This case, thus, is clearly distinguishable. On facts, the Tribunal had held that the assessee was not responsible for the breach of law, a finding on the basis of which the High Court proceeded. It was in this background that the Court upheld the Tribunal’s decision allowing deduction of the amount in question as an expenditure emphasizing that such amount in the hands of the assessee was not penalty but an additional cost for purchase of goods.
In case of CIT, Gujarat V/s. Ahmedabad Cotton Mfg. Co Ltd & Ors., (1994) 1 SCC 632, the assessee company had to pay to the Textile Commissioner an amount in view of the non production and non packing of the minimum quantity of specified types of cloth. It was, in this background, that the payment was held to be allowable expenditure. The Court held that the decision in the case of Hazi Aziz (supra) would not apply.
The Supreme Court in the case of Prakash Cotton Mills Pvt Ltd. Vs. CIT, (1993) 201 ITR 684, had emphasized on the nature of statutory imposts paid by the assessee, be it in the nature of damages or penalty or interest in the context of assessee’s claim of expenditure under Section 37(1) of the Act The test laid down was whether such payment was compensatory or penal in nature.
In the case of CIT Vs. N.M. Parthasarathy, (1995) 212 ITR 105 (Mad), the Madras High Court considered the case where the assessee, an individual running a small scal industry was granted a licence for importing permissible spare parts for construction machinery and spare of machine tools. On the basis of such licence, the assessee imported 400 drums of sodium cyanide from Hungary. When the goods arrived, the Customs Authorities noticed that there was no valid licence covering the consignment and that the provisions of Customs Act, 1962 were violated. This resulted into confiscation of the goods and imposition of redemption fine in lieu of confiscation. The assessee claimed the amount of redemption fine of Rs. 1,84,000/- by way of business expenditure which was disallowed by the Revenue Authorities. The High Court noticed the decision of the Supreme Court in the case of Hazi Aziz (supra) and the ratio laid down therein but observed that in view of later decisions in the case of Prakash Cottom Mills (supra) and Ahmedabad Cotton Mfg Co Ltd (supra), the ratio laid down in the case of Hazi Aziz (supra) cannot be stated to have laid down an inflexible rule of law to be followed in all eventualities and situations.

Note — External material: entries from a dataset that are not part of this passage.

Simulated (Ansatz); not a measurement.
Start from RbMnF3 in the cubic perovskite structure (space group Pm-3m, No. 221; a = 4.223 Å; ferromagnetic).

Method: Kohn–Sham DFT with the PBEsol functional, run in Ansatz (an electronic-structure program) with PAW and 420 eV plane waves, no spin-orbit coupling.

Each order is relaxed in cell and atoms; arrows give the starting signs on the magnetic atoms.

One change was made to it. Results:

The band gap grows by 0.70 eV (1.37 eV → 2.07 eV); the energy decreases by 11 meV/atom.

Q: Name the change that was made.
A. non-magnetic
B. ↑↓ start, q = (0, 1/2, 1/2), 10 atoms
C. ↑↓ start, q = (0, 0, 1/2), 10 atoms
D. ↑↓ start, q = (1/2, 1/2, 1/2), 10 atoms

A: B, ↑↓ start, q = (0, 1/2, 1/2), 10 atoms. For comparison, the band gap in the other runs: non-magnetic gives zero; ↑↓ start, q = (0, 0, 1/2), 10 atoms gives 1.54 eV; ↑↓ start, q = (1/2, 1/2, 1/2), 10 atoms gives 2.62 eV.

In our opinion, the ratio laid down by the Supreme Court in the case of Hazi Aziz (supra) continues to hold the field even post decisions in the case of Prakah Cotton Mills (supra) and Ahmedabad Cotton Mfg Co Ltd (supra). In neither of these two decisions, the ratio laid down in the decision in case of Hazi Aziz (supra) which was a decision of Bench of three Judges can be seen to have been diluted. In other words, what the facts of the case are materially similar as the facts before the Supreme Court in the case of Hazi Aziz, the ratio laid down therein would squarely apply. The later decision cited by the learned counsel for the assessee emphasizes that not the nomenclature of fine or penalty, but the true character of payment must be taken into consideration. If the payment is compensatory in nature, it would be allowable deduction. Judgment of this Court in Pannalal (supra) proceeded on the basis that the infraction of law for which penalty was imposed, was by the importer and not the assessee who had purchased the goods, though the fine was borne by the assessee. It was in this background, the Court had held that the payment in question was in the nature of additional cost of the goods for the assessee.
Reliance was also placed on the decision of Punjab & Haryana High Court dated 9.12.2008 in the case of Commissioner of Income Tax Vs. Hero Cycles Ltd. However, this decision does not lay down any ratio which can be applied in the present case. The observations in the judgment that: “there is no doubt that payments made in the nature of penalty or fine for any wrongful act cannot be allowed as permissible deductions but mere label of the payment is not conclusive. Certain payments may be incidental to the business and have to be allowed on the test of ‘commercial expediency’, if no violation of law or public policy is involved. Where penalty is not for deliberate violation of law.” can at best be seen as passing remarks, obiter dicta but not ratio.
In the present case, the Tribunal, without proper justification or detailed examination of material on record, followed the line of logic adopted by this Court in the case of Pannalal (supra) whereas the facts as we have noticed squarely fall within the parameters of the decision of the Supreme Court in the case of Hazi Aziz (supra). The Assessing Officer had summoned the import licence holder M/s. Rajnikant Brothers whose representative had stated before the Assessing Officer that M.P. Gupta, the present assessee had imported almond by using the licence and that redemption fine of Rs. 75 lacs paid to the Madras Custom House was done by M.P. Gupta. All transactions were made by him and he was responsible for the fine. He stated clearly that as per the agreement, M/s. Rajnikant Brothers were only entitled to the service charges. Thus, there was ample evidence on record suggesting that the assessee had made imports through his direct involvement by using the import licence of M/s. Rajnikant Brothers and that M/s. Rajnikant Brothers merely received an agreed commission. The assessee cannot disassociate or divest himself from the irregularities or illegalities committed in the process of importing the goods. Thus, the penalty was for the infraction of law committed by the assessee. Under these circumstances, the question is answered in the negative i.e in favour of the Revenue and against the assessee. The impugned judgment of the Tribunal is set aside. Accordingly, the appeal is disposed of.
In view of the Revenue’s appeal being allowed, the question of releasing a sum of Rs. 1,90,50,000/- in favour of the respondent assessee would not arise. However, the very d spute with respect to the source of this amount is pending in Suit No. 445 of 2002 before the learned Single Judge. It will be open for the Revenue to file appropriate Motion before appropriate forum as may be advised for withdrawal of the amount.
In view of disposal of appeal, nothing survives in the Notice of Motion. The same is disposed of accordingly.